In January, I wrote a blog about Lui’Ka, my Chinese Shar-Pei, and how age was starting to catch up to her.  When I wrote the blog I knew our time with her was limited and the day was approaching where a decision would have to be made or nature would take its course. On Friday, two days before her 15th birthday, she passed away.

Thursday morning, she was an old dog who could move around on her own, albeit a bit gingerly but she was able to get up and go outside when she needed to.  Thursday night, she wasn’t able to stand up without help.

We were getting ready for bed Thursday night when one of my sons came in to tell us something was wrong with Lui’Ka.  “Mommy, her legs won’t work.”  She must have had some sort of mild stroke because she could walk if we helped her get up, but once she lay down it was as if she couldn’t get her muscles to respond to help her stand back up.  Lui’Ka did not want to sleep on her bed, she seemed to want to be outside beside the Koi Pond, so we carried her outside and made her comfortable beside the pond.  It had become her favorite spot in our yard.  She liked to lie on the slate slab over the skimmer and watch the Koi swim.  I personally think she also liked being able to lean over and get a drink out of what she viewed as a large water dish.

We stayed outside with her for awhile before coming in to put the boys to bed and prepare them for what was going to happen next.  I have to admit that a part of me still hoped she’d go in her sleep, but it was not to be that easy.  The next morning there was no doubt that another stroke had happened and the end was near.  A call was made to the veterinarians office to let them know what had happened and that we’d be coming in as soon as they could take us.

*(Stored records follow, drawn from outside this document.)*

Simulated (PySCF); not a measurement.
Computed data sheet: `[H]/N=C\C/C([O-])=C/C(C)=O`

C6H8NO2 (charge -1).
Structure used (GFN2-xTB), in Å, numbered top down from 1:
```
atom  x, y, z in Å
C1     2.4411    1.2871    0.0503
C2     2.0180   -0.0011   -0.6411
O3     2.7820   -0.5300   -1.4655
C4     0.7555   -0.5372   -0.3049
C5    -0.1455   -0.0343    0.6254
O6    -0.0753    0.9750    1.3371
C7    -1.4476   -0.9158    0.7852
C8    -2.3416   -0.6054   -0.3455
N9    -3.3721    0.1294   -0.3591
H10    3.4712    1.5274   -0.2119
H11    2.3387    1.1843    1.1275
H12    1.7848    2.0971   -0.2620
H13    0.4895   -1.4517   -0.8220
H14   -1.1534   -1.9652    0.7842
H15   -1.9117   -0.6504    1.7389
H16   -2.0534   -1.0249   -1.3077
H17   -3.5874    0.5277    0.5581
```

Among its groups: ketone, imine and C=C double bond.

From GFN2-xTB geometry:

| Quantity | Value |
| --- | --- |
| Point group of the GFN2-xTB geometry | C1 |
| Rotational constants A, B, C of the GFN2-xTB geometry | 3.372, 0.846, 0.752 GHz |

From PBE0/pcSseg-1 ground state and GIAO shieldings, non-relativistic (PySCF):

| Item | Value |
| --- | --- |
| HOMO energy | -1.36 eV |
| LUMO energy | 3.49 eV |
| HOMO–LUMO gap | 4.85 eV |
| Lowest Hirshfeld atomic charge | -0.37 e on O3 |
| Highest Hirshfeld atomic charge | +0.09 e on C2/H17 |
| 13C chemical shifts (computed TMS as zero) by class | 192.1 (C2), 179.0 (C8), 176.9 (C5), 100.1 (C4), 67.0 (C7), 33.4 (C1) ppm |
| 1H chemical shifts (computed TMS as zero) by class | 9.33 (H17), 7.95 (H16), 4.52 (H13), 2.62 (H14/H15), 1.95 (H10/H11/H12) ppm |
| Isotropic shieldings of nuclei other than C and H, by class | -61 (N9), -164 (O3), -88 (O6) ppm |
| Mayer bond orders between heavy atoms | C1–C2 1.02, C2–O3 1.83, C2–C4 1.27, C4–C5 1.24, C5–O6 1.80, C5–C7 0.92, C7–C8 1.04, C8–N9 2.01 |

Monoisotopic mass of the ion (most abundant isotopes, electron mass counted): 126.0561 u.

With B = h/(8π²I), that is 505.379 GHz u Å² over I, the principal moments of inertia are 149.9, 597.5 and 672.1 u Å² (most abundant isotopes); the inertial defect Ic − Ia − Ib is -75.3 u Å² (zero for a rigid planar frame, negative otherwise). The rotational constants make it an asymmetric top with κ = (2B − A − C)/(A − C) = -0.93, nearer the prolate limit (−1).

Lui’Ka left this world with the feel of my oldest son’s hand stroking her fur and the knowledge that she was loved.

Rest in peace my friend.

Lui'Ka by the Koi Pond

Lui’Ka by the Koi Pond

We plan to move an iris bed from one part of our yard to curve around the side of the pond.  When we get her ashes back, we’ll put them on the irises so that she will always be beside the pond.  I’d like to find a nice concrete statue of a sleeping Shar-Pei to go in the garden in memory of her.  If anyone has seen a statue like this, please let me know.

Mairead Walpole is the pen name for a somewhat introverted project and contract manager who has 20+ years of business and technical writing under her belt. In her spare time, Mairead writes paranormal romance among other genres. Her first novel, “A Love Out of Time” is available through Second Wind Publishing (www.secondwindpublishing.com) or Amazon.com.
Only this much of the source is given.